Jason Miller -- World News Trust
Are we not the whores of big business, selling our product for their commercial lust? --Arthur Erickson
Sept. 14, 2006 -- When George Bush spoke at a maritime training center in Piney Point, MD, on Labor Day, 2006, ostensibly he was a respected leader paying tribute to the hard-working men and women forming the backbone of the nation’s economy.
In reality, Bush is a pimp for the moneyed interests and corporations who wield most of the wealth and power in the United States. Bush, his administration and Congress represent the interests of this tiny slice of the United States population with unwavering dedication. Money, profits, and property are the paramount elements in their perverse system of values. And by their reckoning, people are commodities. Those amongst the population who are fit to work are whores who exist to service their needs and satisfy their desires. And the aristocracy’s goal is to entice or extort their whores to perform as cheaply as possible. Disabled, infirm, elderly, and unemployable individuals are “useless eaters” who have no intrinsic value because they cannot produce profits. Ergo federal programs supporting their meaningless existences are rapidly shrinking.
Consider this excerpt from Bush’s laudatory speech (even a whore needs to have their ass kissed once in a while):
"Today, on Labor Day, we honor those who work, and we honor those who work because, in so doing, we recognize that one of the reasons why we're the economic leader in the world is because of our work force. And the fundamental question facing the country is, how do we continue to be the economic leader in the world? What do we do to make sure that, when people look around the world next year, and 10 years from now, they say, the United States is still the most powerful economy in the world? I think that's an important goal to have, because when we're the most powerful economy in the world, it means our people benefit. It means there's job opportunities. That's what we want. We want people working. We want people to realize their dreams."

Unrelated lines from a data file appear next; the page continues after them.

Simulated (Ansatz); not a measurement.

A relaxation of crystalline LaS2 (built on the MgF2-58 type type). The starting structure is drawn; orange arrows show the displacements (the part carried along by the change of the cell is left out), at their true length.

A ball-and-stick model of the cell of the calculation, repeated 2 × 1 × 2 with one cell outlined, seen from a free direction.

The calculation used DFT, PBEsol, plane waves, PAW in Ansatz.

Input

Bush wants to keep the “people working” so he and “his base” can continue to “realize their dreams.” Wage slaves in the United States who still believe they can achieve the American Dream are chasing a one in a million shot. Not unlike a gambling casino, the odds they face are tremendous and the house almost always wins. Almost no one successfully scales the craggy peaks separating the poor from the rich in the United States. Yet like those who run the gaming industry, the aristocrats atop the economic order need that occasional “big winner” to “prove” that the system is still a meritocracy.